Hacker News new | ask | show | jobs
by logarhythm 1548 days ago
Your understanding of Polylith is essentially correct. It is a combination of existing ideas, such as monorepos, convention, components, interfaces, encapsulation, and static code analysis. However, I'd argue that what emerged in Polylith from those ingredients was more than the sum of its parts - due to how those particular concepts resonate with each other.

For example, because of the forced conventions, it's trivial for the Polylith Tool to perform static code analysis on a Polylith codebase. This means that the tool can identify the subset of tests to run, based on the components that have changed since the last run. Which leads to a fast-feedback loop, and encourages both good testing practices and fine-grained component modularity.

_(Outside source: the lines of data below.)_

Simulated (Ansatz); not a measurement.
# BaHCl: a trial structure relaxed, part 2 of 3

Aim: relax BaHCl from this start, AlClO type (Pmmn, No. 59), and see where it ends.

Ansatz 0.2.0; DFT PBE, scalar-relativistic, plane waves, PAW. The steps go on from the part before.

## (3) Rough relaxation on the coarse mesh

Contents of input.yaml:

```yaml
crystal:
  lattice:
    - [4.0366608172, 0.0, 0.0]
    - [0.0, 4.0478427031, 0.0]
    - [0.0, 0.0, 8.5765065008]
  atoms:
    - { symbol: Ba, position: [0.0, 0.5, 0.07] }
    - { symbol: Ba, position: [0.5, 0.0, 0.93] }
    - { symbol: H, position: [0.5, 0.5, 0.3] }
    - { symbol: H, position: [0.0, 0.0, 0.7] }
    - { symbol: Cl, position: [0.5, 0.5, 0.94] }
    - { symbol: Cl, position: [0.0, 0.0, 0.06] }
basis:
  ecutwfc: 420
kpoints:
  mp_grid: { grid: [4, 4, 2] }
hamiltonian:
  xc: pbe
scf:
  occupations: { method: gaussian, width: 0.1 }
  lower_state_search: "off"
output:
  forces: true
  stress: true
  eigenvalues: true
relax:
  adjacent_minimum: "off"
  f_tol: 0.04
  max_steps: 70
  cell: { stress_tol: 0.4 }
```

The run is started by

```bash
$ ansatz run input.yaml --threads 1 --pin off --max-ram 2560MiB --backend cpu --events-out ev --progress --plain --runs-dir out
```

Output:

Polylith gives you a system-level architectural building block; the component, which encourages a modular design and separation of concerns. However, you're right that it's still possible to create spaghetti code with Polylith. All it would take is poorly designed components, with bad names, multiple reasons to change, and exposing their state everywhere. However, I'd argue that when you give someone a well designed tool (like Polylith), then they're more likely to craft a well designed product with it.

To understand how builds and deployments work with Polylith, I'd recommend reading the "Workflow" section in the Polylith Tool's documentation: https://polylith.gitbook.io/poly/workflow/shell (especially "Build", "Git", "Continuous Integration", and "Testing").

2 comments

It feels like what you're going to get out of using it is basically a set of conventions, best practices, rules and tooling support that make doing the right thing (for some specific opinions of right, but I think I share enough of the opinions to leave it at that caveat) the natural and obvious thing to do.

I'm sort of reminded of adopting a formatting and linting stack across a codebase - so long as it mostly makes mostly good choices, the shared conventions are usually a net win overall just because it (a) makes code more accessible across the team (b) gives you a solid default way to resolve a lot of choices.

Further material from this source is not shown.